Wednesday, May 4, 2011

#181-RANDOM QUESTIONS

FOR THOSE OF YOU NOT ON BLOGSPOT THERE IS A WEIRD RANDOM QUESTION SECTION THAT DOES JUST THAT, GENERATES RANDOM QUESTIONS THAT ARE WEIRD.  IT IS THE QUESTIONS THAT MAKE ME WONDER ABOUT THE PERSON OR PERSONS COMING UP WITH THEM.  WHAT ON EARTH IS THE PURPOSE OF THESE QUESTIONS?  ARE THERE PEOPLE OUT THERE CHAMPING AT THE BIT TO RISE TO THE BATE? (Is that a mixed metaphor?)  I WOULD LOVE TO SEE HOW THESE QUESTIONS ARE ANSWERED.  SO, I GUESS THAT MEANS THAT I ACTUALLY HAVE TO READ ALL THE PROFILES OF THE BLOGGERS I FOLLOW.  OK... ... ...BE RIGHT BACK!

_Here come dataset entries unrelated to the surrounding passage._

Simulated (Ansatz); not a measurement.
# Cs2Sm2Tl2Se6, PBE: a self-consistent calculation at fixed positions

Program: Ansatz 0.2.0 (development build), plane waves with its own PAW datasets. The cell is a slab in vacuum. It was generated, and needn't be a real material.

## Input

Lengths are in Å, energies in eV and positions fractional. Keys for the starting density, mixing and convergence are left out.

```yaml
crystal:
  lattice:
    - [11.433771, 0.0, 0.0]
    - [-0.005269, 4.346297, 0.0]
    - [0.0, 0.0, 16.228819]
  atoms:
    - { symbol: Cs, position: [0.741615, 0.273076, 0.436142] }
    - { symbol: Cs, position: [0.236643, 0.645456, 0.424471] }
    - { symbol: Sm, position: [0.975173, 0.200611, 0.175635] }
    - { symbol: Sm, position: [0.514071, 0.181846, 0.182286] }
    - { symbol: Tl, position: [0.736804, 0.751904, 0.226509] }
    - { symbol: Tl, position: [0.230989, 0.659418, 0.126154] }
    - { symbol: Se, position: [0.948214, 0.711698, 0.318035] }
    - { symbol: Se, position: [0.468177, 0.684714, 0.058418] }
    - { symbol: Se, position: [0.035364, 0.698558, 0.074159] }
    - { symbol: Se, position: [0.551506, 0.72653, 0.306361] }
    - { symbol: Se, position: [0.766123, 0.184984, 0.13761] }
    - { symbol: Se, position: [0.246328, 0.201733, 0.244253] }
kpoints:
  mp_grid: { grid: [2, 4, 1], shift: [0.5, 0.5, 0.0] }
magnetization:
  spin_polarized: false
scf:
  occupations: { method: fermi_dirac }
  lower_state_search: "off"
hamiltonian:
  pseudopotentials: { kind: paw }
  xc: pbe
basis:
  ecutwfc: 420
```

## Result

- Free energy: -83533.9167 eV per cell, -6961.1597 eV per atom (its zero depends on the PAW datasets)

60 minutes later... ... NOPE!  Nobody answered any random questions.  No surprise there! I mean, take a look at them. Can you come up with any answers to these dumb questions?  For that matter can you come up with any reasons for having these questions on a profile in the first place?  Here is a sampling of some of the questions and my feeble attempt to answer them  (FYI: since I wrote this I did find 1 person who answered one of the questions):


1.  You can punch a hole in an apple using a straw. How do you think that makes your milkshake feel?
 I would be more concerned about how my apple felt having a foreign object jabbed into its side.  The more serious question is what if I sucked on the straw and inhaled the little core!  Would the straw be sorry?          
2.  Try writing your name with your other hand. Where was that person raised?
That's obvious.  I was "left" out in the cold and raised by squirrels (I have been called squirrelly often).

3.   Which is easier to make a model airplane out of and why: a banana peel or a wet sock?
Both!  Each of them can fly a long distance when thrown.  And they both would make terrific "splat" as they impacted the head of who (or is it whom) ever they struck.
4.  If your whole body was a hot air balloon would you stop eating spicy food?
Depends if I want to go up higher or gradually float back to earth.  With my gastric problems this is something I would have to consider carefully (or I could be on my way to the moon).
5.  Which is more important to you and why: flexibility or expandability?
BOTH are equally important particularly if we are talking about my jeans.
6.  The first time you had your shoes taken off - how surprised were you to see that you still had toes?
The first time I had my shoes taken off I was probably too young to know.  After all, I used them for sucking on and probably thought they were, ahhh, something else.
7.  If you could peer far enough into the night sky, you'd see a star in any direction you looked. When would you sleep?
So!  Who cares?  Been there done that. And,  since it would have to be night time to see the stars I assume I go to sleep after I got through boring myself to death by looking at the stars ALONE.
  
8.  The squish of mud between your toes; how would you live your life as a frog?
 I love the squish of mud between my toes.  I would spend my time on a lilly pad trying to catch lightening bugs (to see them light up my belly to make me laugh).
9.  You forgot your mom's birthday! What can you make out of super glue and olive pits?
Mom's are easy.  My mother LOVED what ever I made her.  My suggestion would be to glue the pits onto her FAVORITE pillow sham in the shape of a heart.  And I wouldn't forget to sign it, "I LOVE YOU," with a sharpie.  (No, I swear, I never did that... ... ... exactly).
10. How is an ankle unlike a consequence? 
I saved this for last because it is the hardest.  An ankle is not a consequence because it is a sequence.  A sequence of bones... ... ...and the foot bone connected to the ankle bone, and the ankle bone connected to the leg bone... ...Dem bones, dem bones, dem dry bones... ... ...


DON'T ROLL YOUR EYES AT ME!  THINK YOU CAN DO BETTER?  HAVE AT IT!